Ancient Medieval Village of Sheraton
During medieval times the area was important for agriculture, commerce and manufacture. Much of the area was owned by the medieval Benedictine monastery at Durham and by the ‘Prince Bishops’ who between them controlled all of the land ‘between the Tyne and Tees’. It was these monks that were the first to exploit the rich mineral wealth of the Plateau, beginning a long history of mining and quarrying in the Limestone Landscape area.
The landscape and settlement pattern established during this period provides a good deal of foundation of the landscape we see today. The distinctive rig and furrow ploughing pattern, often cutting across modern field boundaries survives around many villages of medieval origin.
A number of deserted medieval villages have been discovered within the Limestone Landscapes area and have been designated as Scheduled Ancient Monuments due to their national importance including deserted villages at Sheraton and Coxhoe.
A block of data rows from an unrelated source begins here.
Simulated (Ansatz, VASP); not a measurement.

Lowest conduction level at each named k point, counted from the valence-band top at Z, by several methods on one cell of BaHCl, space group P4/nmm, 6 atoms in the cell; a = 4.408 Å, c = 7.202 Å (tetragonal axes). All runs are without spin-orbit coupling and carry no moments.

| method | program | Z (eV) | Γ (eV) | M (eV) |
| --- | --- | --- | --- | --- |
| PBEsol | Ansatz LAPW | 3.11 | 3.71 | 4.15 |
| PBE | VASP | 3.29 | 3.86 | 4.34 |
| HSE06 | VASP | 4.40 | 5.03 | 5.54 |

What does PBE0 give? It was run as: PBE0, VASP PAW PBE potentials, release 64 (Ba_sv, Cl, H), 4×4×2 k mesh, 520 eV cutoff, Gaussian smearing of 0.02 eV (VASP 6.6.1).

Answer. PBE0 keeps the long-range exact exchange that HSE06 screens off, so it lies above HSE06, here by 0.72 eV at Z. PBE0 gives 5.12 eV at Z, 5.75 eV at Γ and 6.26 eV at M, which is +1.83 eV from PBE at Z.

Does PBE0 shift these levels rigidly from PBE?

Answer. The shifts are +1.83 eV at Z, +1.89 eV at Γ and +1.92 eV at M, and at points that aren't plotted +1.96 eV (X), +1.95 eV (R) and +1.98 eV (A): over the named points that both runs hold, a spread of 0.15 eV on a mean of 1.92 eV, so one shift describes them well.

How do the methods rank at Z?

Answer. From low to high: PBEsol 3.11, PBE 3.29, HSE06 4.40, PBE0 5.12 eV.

The only substantial medieval town on the Magnesian Limestone was Hartlepool with Sandwell Gate, part of a defensive wall built to defend against Scottish raids still surviving.
Surviving buildings from this era are few and far between but a few exceptions include Hylton Castle near Sunderland, a medieval manor house – Seaton Holme at Easington and two smaller hall and tower houses – Ludworth and Dalton.